Salafis Rise After Mubarak’s Fall
One of the ironies of the concerns so many pundits had with the Egyptian revolution was their worries about the Muslim Brotherhood. Most of us who studied Egypt said not to worry–the Muslim Brotherhood is
- fairly moderate these days, and
- not as popular as many people think.
We expected they would try to work within the new political system. So far, that’s what is happening.
But as a recent New York Times report describes, the revolution has unleashed large numbers of Salafis, Muslims who adhere to what they believe to be the practices of the first three generations of Muslims.
But since Mubarak fell Feb. 11, many Salafists held for years without a legal basis have been released, here and across the country. In Dubanah al-Kabirah, they have returned home, and the most aggressive of them are seeking to impose their radical views with a boldness they would never have dared exhibit in Mubarak’s days.
There is nothing inherently wrong with Salafism, of course. But these narrow notions of Islamic practice often lead to intolerance. Much of the current Muslim-Christian violence has apparently been carried out by Salafis. Many of the “Vote Yes” campaigns in the recent referendum were organized by Salafis, and Salafis are said to be responsible for much of the violence carried out against “Vote No” campaigns.
Just as democracy sometimes brings into power governments we might disapprove of, so legal freedom can create spaces for legal but unsavory practices:
Not only were the imprisoned Salafists released to go about their business, villagers said, but the chastened local police force also no longer feels it has the authority to challenge them in the streets unless they clearly break the law.

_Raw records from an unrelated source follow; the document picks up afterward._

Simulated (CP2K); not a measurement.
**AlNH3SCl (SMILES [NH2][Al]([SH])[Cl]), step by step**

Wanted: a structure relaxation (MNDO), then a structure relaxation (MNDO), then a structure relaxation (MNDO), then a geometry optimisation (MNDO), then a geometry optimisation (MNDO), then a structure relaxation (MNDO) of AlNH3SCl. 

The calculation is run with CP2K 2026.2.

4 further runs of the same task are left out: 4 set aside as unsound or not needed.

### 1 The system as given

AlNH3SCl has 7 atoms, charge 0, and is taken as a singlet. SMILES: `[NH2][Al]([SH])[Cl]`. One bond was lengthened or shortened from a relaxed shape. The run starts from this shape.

“The police are the same people,” Abdusattar said, “but before, they could humiliate people, and now they don’t say anything to anybody.”
Perhaps the biggest challenge is that some Salafist groups preach that democracy is incompatible with Islam. Al Masry al Youm English reported that Salafis had been handing out pamphlets making this case in Cairo
According to one of the flyers, the values of democracy violate the law of God. Further, democracy “allows the people to govern themselves even if they are violating the rule of God.” The flyer, titled “Be a Salafi” called on citizens to reject all voices advocating for a civil state, as such a state would mean the separation of religion from general life and people being governed without the law of God.
Interestingly, some pro-democracy advocates would criminalize even this behavior:
Hassan Nafaa, a political science professor at Cairo University, said the content of these flyers “is expected from some Salafist groups, whose members reject anyone different to them.” He went on to say, “It is the state’s duty to criminalize such practices, which interfere with every citizen’s freedom of expression and belief. The fear is that such practices could influence those with limited intelligence, who could then be exploited in supporting and promoting these ideas.”